On Fri, Nov 25, 2005 at 02:27:23PM -0200, Henrique de Moraes Holschuh wrote:
> Well, the email about the new bin-NMU structure implied that it was fixed
> for *NMUs done through that structure*.  

Then the email was wrong. *shrug*

> > > > My objection is that it's *useless* for *Debian*. Debian has too many
> > > > sources for packages for key management to be plausible, and keeps
> > > This applies to .changes files too, with the aggravating addition that those
> > > are a bitch to find right now.
> > Uh, no, .changes files are not remotely useless for Debian right now.
> > Where would you get that idea?
> I was refering to "Debian has too many sources for packages for key
> management to be plausible".  Duh, obviously .change files are useful for
> Debian, DAK needs them.

Then my comment doesn't "appl[y] to .changes files too".

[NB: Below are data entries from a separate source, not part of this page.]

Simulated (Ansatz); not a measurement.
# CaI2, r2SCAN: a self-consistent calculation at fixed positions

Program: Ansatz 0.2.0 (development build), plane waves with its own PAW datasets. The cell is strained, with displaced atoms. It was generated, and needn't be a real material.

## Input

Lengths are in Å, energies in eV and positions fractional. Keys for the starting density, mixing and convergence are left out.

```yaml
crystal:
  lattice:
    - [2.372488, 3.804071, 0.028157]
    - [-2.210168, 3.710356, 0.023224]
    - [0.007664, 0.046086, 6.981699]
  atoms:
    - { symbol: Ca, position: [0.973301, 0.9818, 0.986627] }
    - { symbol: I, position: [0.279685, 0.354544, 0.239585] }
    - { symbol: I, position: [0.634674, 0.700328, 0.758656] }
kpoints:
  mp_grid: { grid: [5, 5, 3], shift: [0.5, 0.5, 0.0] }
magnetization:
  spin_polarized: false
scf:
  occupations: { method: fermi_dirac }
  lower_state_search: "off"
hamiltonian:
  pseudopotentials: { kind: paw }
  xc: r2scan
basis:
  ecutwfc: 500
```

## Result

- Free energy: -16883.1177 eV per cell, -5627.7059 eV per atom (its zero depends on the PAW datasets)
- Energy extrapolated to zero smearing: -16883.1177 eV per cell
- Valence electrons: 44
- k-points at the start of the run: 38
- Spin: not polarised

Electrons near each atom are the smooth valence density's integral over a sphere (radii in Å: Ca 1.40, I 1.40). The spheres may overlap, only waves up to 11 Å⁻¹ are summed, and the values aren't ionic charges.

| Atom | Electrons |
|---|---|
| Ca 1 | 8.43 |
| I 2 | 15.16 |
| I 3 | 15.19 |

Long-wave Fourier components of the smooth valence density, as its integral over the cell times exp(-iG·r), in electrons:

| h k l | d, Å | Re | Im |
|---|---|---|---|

> > The tools are the least concern; what's a few dozen lines of code here
> > and there matter? If you insist every package only be uploaded once, and
> > do the maximum packages per day, and stop all other development just to
> > get deb sigs done, it's roughly half a year before that's finished. New
> > packages, bug fixes, new upstream versions will make it take longer.
> Who said anything about adding in-deb sigs to the entire archive?

If they provide a useful service, then of course they should be
everywhere. If they don't provide a useful service, why should they be
anywhere?

The dak check, for reference, is the one that authenticates an ar's in
the correct form, it's not an explicit "we had dpkg-sig" check.

> If I want dpkg to always check a signature, it is because it is a signature
> I know must be there.  Like an hypothetical signature added by
> DAK/dinstall/whatever, or a signature I add to all debs in a specific
> repository under my control (and in this case, with a timestamp under my own
> control too, which means I can use it).

Again, what you do in your own repositories is _fine_. .deb signatures
are a completely useful thing to do in some circumstances; which I'm
inclined to classify as "private development / public release". Debian
just happens not to be in that problem space.

> > a signature by a random Debian developer to mean something is not
> > reasonable.
> YOU are the one who is bringing in signatures from j.random developer.

Uh, no, it's what this thread's about. You know, random developers
uploading signed packages to the archive...?

> > I'm tempted to do something like that anyway to see if the md5sum
> > exploit can be used to create fire and ice .debs. Without signed debs,
> Make that an exploit that says "kaboom, you're it" but still runs dpkg, and
> I will help you with it.

ATM I've got better things to do. But xmas is coming up, with the
corresponding need for a pointless xmas project...

> > The explanation you need is "...which is useful because _____". Again, I
> > can't see any need for multiple signatures for Debian; for non-Debian,
> > if deb sigs are convenient, use them.
> deb sigs get a lot less convenient if Debian doesn't allow them in debs
> uploaded to the archive.  

How so? Seriously -- add the signature after uploading to Debian. At
worst, if you have a deb that's in both Debian and some other source,
you might end up installing the unsigned .deb from Debian instead of the
signed version -- but you've still verified it just like every other
Debian package, so... big deal?

If you set up apt's pinning correctly, that won't even happen.